Dr Bea Wohl, Professor Rebecca Fiebrink and David Hevey
Thesis
Designing Accessible Tools for Digital Making
About
This project is situated at the intersection of Accessibility, Digital making, and Human-Computer Interaction. It is personally important to me as a neurodivergent digital maker with my own experiences of disability. The research aims to increase the accessibility of digital making to disabled creatives through free, open access design software, and to generate new knowledge in the field.
Arts and crafts, including digital making, have a long-established positive impact on agency, well-being and community building (Rubin, 1990; Lazar et al., 2018). These benefits are dependent on accessible facilities and technical support (Hurley, 2020). While makerspaces, makers’ knowledge sharing platforms and making software are often presented as open and inclusive, this is not the experience of many underrepresented groups, such as the disabled and neurodivergent communities (Carstensten, 2014; Hurley, 2020; Mühür and Yurt, 2021).
Key contributions include a better understanding of the experiences of disabled makers with fatigue- and concentration-based accessibility needs, a design and prototype for a Computer-Aided Design software developed with an accessibility-first approach, as well as workshops and other forms of knowledge sharing addressed to disabled makers. The project utilises the methodological frameworks of Co-design, Autoethnography, Design Justice and Iterative Design, and is intended to contribute to the community and promote community-oriented design practices in creative technology.

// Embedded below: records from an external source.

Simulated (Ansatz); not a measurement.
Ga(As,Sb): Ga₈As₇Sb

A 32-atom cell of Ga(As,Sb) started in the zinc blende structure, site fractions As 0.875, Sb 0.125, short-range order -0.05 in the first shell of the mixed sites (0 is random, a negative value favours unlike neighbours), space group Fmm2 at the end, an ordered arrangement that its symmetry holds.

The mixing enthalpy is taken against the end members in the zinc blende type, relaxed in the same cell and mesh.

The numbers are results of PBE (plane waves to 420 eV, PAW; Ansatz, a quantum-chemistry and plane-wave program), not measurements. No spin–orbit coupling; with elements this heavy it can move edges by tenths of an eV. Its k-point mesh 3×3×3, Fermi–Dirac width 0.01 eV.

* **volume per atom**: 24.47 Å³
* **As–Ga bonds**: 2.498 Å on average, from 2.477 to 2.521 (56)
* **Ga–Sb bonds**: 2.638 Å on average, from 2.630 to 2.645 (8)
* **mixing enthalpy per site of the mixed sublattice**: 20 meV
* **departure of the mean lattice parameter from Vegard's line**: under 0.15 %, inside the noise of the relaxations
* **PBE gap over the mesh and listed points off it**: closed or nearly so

The proposal has been developed in partnership with Shape Arts, a disability-led organisation which works to improve access to culture for disabled people by providing opportunities for disabled creatives, training cultural institutions to be more open to disabled people, and through running participatory arts and development programmes. The research is supported by the combined arts, design, accessibility and computing expertise of UAL Creative Computing Institute and Shape Arts.